I’m all about people loving themselves. Nothing makes me happier than knowing someone loves themselves like Kanye loves Kanye, or like Kim loves attention. But there are certain types of “confidence” that are really just low self esteem in a gaudy well designed costume, that are actually counter productive to a positive self image.
In the words of my girl Condi, self esteem comes from achievement, not lax standards and false praise.
“Everyone is beautiful” confidence
I’ve said this a thousand times before and I’ll say it a thousand times again, but everyone isn’t beautiful. Although as a society, certain beauty standards are accepted and promoted, beauty at its core is subjective and I encourage people to learn to think for themselves and define beauty at a personal level, but no one person will ever think that everyone they see is beautiful, and that doesn’t make them an asshole. That makes them normal. Instead of enforcing an idea as obviously stupid as “everyone is beautiful” we should be trying something like “the only opinion you have control over is your own” or “someone out there probably thinks you’re ugly but what you think of yourself is literally all that matters.”
Painfully obnoxious confidence
You used to hate yourself and cry in the mirror. You still hate yourself and cry in the mirror, but now you don’t want anyone to know about it. I get it. There’s nothing wrong with genuine arrogance, but the over the top displays that insecure people put on are so unbearably transparent that it’s both physically and mentally agonizing to be around. Confidence is a marathon, not a sprint, people. Relax.
Social media confidence
If anything, likes reflect how popular you are, not how attractive you are. Don’t let likes or a lack of them get to your head, it’s that simple.

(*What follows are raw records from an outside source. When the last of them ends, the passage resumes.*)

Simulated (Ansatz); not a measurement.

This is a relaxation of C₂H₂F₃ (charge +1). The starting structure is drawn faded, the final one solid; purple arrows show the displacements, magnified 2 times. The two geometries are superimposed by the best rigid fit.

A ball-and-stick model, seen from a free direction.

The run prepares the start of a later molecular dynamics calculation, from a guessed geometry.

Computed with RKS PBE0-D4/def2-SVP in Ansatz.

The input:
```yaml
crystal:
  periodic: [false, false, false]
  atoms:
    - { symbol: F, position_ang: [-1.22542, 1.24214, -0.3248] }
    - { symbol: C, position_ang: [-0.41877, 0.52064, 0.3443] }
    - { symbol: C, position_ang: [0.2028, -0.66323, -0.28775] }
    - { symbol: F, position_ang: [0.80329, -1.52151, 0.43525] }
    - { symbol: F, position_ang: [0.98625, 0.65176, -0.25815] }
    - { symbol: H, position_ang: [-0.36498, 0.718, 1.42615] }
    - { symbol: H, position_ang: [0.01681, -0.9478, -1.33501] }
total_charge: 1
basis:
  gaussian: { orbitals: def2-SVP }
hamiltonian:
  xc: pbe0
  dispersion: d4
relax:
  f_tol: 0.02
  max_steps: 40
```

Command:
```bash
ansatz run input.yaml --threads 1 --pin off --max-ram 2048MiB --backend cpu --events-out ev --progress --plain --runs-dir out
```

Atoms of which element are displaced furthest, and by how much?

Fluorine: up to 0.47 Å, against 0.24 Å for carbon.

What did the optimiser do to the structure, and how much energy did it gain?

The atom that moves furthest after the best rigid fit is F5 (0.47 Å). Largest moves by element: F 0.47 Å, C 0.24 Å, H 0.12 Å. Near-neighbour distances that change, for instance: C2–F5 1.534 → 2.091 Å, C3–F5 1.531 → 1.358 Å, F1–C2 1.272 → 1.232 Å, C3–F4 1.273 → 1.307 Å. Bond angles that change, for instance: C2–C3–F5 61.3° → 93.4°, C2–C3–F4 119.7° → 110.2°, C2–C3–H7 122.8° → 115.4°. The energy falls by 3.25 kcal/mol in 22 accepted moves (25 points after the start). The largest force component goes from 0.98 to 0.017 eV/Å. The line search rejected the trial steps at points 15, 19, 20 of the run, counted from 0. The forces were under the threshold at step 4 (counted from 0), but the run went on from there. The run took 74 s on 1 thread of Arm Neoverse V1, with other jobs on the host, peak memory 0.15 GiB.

Confidence based off of sexual attention
Do what you want with your body, but do it because you want to not because you need your appearance validated by some drunk guy with a half chub.
You feel hot, you feel wanted, you feel ready to drown small army in your underwear, but it’s a short lived phenomenon and in reality, no matter how gorgeous or desirable you may actually be, the guy is more than likely just looking for something to do with his loins. Any confidence that occurs with your clothes off and another person’s body parts intertwined with yours will be false and fleeting.
You can preach until you’re blue in the face that a girl’s promiscuity has nothing to do with her self worth, but a person that thinks they can use sex as currency to achieve a positive self image is not only seriously misguided but does not respect themselves.
Confidence from your friends
If there’s anything my college career has taught me, it’s that these hoes, in fact, ain’t loyal. One week your a girl’s #WCW with a long caption about how she couldn’t picture life without you and you’re basically mother theresa in Beyonce’s body, and the next she’s plotting your social homicide with every bitch you ever hated before she’s even unfollowed you. Heart eye emojis turn into mean spirited screen shots real quick, so don’t leave your self esteem in the hands of friends.
Confidence that tears others down
We’ve all seen Mean Girls, so I’m disappointed that women in their 20s and 30s have yet to reach the realization that Cadie Heron did on stage at her nerd convention at the ripe age of 16.
I’m not going to tell a girl what she can and can’t do with her face, hair or paychecks, and there’s nothing wrong with putting effort into presentation, but if you depend on weave or makeup to feel confident in your appearance, you’re living a lie my friend. As hard as it may be to swallow, you’ve probably swallowed worse before. Do better. I believe in you.